Last Friday evening I drove to Rockland to meet with leaders of the SEIU, the union that represents most of Maine’s state employees (you can view the video here). I was the first of several candidates who spoke, and I discussed with them some of the challenges that we would face together when I become governor. Among other things, I told them that I think we need to work hard on making customer service part of public service.
Many Mainers, I told them, believe that state government is too remote, too big, too unfriendly, leaderless and just plain broken. They think that we pay for too many things that we don’t need or can’t afford, that we pay too much to deliver what we do need, and that customer service from state employees isn’t always as good as it should be. . . We need to change that, I said.
Well, you’d have thought that I was a traitor to our state! One of my opponents — I won’t name names because I don’t want to embarrass her — took to the podium a few minutes later and positively denounced me. “Maine people aren’t customers of the state government,” she yelled. “We are the owners!”
Well, yes, we are the owners. We certainly are taxpayers. But we are also the customers of state government.
When was the last time a state inspector came to your business and apologized to you as a government “owner” for interrupting your workday and asked how he or she could help you?
When was the last time that you walked into a Department of Motor Vehicles office and felt like an owner and not a customer?
Read in the continuation what I had to say to the SEIU.
My name is Eliot Cutler, and I am looking forward to working hand in hand with you as Maine’s next governor.
I will be your governor, your leader, but I also want to be your partner. We will share the toughest assignment state employees have ever had. You know as well as I do that the next 10 years will be the single most challenging decade in Maine’s history.
We need to get Maine people back to work, raise income levels and restore our tax base. To do that, we must focus on strategies that will make a difference everywhere in Maine.
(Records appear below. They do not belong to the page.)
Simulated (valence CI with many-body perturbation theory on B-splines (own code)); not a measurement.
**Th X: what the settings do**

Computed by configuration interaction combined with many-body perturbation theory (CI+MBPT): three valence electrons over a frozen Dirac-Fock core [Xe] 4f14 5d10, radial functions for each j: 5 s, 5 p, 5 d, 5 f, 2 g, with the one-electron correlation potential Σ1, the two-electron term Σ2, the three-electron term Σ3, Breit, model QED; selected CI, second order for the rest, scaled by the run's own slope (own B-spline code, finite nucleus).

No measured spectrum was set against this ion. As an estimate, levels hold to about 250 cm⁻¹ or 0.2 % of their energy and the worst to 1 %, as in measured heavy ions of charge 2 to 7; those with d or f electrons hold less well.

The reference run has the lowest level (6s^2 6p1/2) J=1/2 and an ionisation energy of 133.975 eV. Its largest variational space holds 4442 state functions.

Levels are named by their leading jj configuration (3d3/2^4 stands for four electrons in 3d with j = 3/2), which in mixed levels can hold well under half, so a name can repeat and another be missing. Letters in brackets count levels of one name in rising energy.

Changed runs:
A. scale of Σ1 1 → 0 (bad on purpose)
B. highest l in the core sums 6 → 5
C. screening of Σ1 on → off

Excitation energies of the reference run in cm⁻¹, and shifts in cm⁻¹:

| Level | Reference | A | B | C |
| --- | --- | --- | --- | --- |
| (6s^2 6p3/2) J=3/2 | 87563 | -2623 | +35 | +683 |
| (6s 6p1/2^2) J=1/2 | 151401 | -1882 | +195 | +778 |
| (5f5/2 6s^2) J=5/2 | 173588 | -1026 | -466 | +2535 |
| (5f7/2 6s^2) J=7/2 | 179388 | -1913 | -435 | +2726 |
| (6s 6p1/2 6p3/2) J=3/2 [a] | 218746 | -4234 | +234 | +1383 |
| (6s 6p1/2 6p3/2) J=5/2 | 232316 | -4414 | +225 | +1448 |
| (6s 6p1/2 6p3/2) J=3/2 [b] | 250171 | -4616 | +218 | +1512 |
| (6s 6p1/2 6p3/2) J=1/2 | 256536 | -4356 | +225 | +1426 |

We need to cut the cost of living and cost of doing business in Maine, so that we can make the most of our competitive advantages. We need to lower our energy costs, especially the cost of electricity. We need to lower our healthcare costs, while making essential healthcare services available to everyone in Maine. And we have to invest in education, while doing a much better job of using the education assets we have.
Those tasks would be challenging in the best of circumstances, but this is no ordinary time. While we work to reinvigorate our economy, we also must reduce government spending – maybe by as much as 20 percent on top of the cuts already made. We must make state government more efficient and more innovative. And we will need to do all of this while rebuilding the trust and confidence of Maine citizens in their state government.
I know how hard most of you work, and I know just how dedicated most of you are to your work and to the people whom you serve. But, folks, we have a problem. I have spent the past four months driving all over our state, listening to our customers — Mainers from all walks of life. Let me tell you what I have heard from them:
Many believe that Maine has lost its way. Many believe that state government is too remote, too big, too unfriendly, leaderless and broken. They think that we pay for too many things that we don’t need or can’t afford, that we pay too much to deliver what we do need, and that customer service from our state employees isn’t always as good as it should be.
During the past two weeks alone, I asked three big employers — at a lumber mill, a manufacturer and a large farm — whether anyone from state government had visited them in the past seven or eight years to ask them how they were doing, what they needed, how could Maine help them grow. And from each of them the answer was no.
We need to change that.
We need to work on the customer service part of public service. We need to give every state employee a reason to be proud of being one; every one of you should be respected, liked and admired in your communities and by the people you serve.
Bluntly, the time for tinkering on the margins is over. We need to make fundamental changes in how we deliver state services and how we spend the hard-earned money Maine people pay in taxes. We need to focus on efficiency, performance, customer service and accountability.
The point is this: We need to keep people from wishing that they had voted for Tabor I, stop giving people reasons to vote for Tabor II, and see to it that there is no foundation left for Tabor III.
We need to make Maine work again for Maine people.
We can make it work. Maine can work better for all of us. . . but only if we share a common vision for Maine’s future, if we stick to a focused strategy for making it happen and if we change some of the ways we govern ourselves and deliver public services in Maine.
You folks hold the keys, so here is the bargain that I want to strike with you:
You have the ideas. You know what we need to do. If there are laws that we need to change because they are contributing to our problems, rather than helping to solve them, I want to know. If there are rules we should get rid of because they don’t work, tell me. If there are better ways to do what we need to do, I’ll be all ears.
For my part, I will lead you, I will challenge you, I will empower you and I will figure out how to reward you. I promise you that.
Let’s all remember this:
Dirigo is our state motto. It means, I Lead. The job of leadership belongs to every one of us, every state employee. I want Dirigo to mean something again in Augusta, in the Blaine House, and to be a source of pride for every public servant in the great State of Maine.
I don’t care if you are a Democrat, a Republican, a Green or an Independent. If you have the pride in Maine that I have, if you love Maine as I do, then you can stand with me and work with me. Maine can work again . . . for all of us.